| Brinda Karat comes out of Parliament after meeting the Prime Minister. (PTI)
New Delhi, Nov. 24: The government’s hope of making Parliament’s winter session “productive” with the passage of three important bills — on banking, pension and tribal affairs — appears to have run aground after the Left refused to play ball.
External affairs minister and leader of the Lok Sabha Pranab Mukherjee had a lunch meeting with Left leaders in Parliament today to break the impasse on the Banking Regulation (Amendment) Bill and the Pension Fund Regulatory and Development Authority Bill.
Finance minister P. Chidambaram was also present at the talks. According to sources, the Left leaders told Mukherjee they would “get back” to him and another meeting has been slotted for Wednesday.

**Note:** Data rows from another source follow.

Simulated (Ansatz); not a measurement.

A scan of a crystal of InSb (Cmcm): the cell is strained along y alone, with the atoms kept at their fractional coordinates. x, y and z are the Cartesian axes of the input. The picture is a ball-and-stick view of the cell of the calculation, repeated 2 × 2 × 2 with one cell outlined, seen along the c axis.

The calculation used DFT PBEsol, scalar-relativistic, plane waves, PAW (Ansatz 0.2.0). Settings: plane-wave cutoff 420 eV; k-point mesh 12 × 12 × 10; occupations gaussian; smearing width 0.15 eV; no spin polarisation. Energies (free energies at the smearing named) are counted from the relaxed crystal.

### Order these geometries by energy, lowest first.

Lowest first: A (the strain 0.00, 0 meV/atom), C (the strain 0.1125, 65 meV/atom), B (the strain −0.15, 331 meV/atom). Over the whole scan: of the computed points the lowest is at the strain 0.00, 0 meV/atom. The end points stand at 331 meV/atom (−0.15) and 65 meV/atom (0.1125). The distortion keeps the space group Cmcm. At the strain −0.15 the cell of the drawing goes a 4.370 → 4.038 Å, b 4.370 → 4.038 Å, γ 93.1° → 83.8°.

On the Scheduled Tribes (Recognition of Forest Rights) Bill, the CPM reiterated its opposition to two provisions —making 1980 the cut-off date for legalising the right of tribals to own forest land that they have been cultivating, and two, evicting non-tribal land-holders from their forest dwellings.
“A cut-off date of over two decades ago will mean a mass eviction of the tribals,” said its MP Brinda Karat. Those who settled after 1980 will have to move out if the bill becomes law.
Brinda, who met Prime Minister Manmohan Singh today with a delegation of tribal representatives, voiced the CPM’s concerns over the government’s alleged efforts to dilute the recommendations of a joint parliamentary committee that looked into the bill.
Government sources said there was “no way” they could accept the proposal to bring forward the cut-off date to 2004. “There will be huge opposition from the environment lobby. Its refrain is the forests will then be overrun by human beings,” a source said.
“We are bringing the bill essentially to rectify a historical wrong, but 1980 is as far as we can go.”
The Forest Conservation Act enacted in 1980 is widely thought to have added to the problem of land alienation of forest-dwellers by taking away their ownership rights.
The government suggested bringing another bill for non-tribals, but the proposal was shot down by the CPM. Sources said the only way out is to introduce a special rule in the bill to address the CPM’s demand.
The only concession the government is prepared to make is to enhance the land ceiling from the present limit of 2.5 hectares per person.
On the women’s reservation bill, Mukherjee is expected to discuss the RJD’s call for another all-party meeting with the Prime Minister and Sonia Gandhi. RJD chief Lalu Prasad yesterday demanded a quota for other backward classes within the proposed 33 per cent quota for women in Parliament and Assemblies.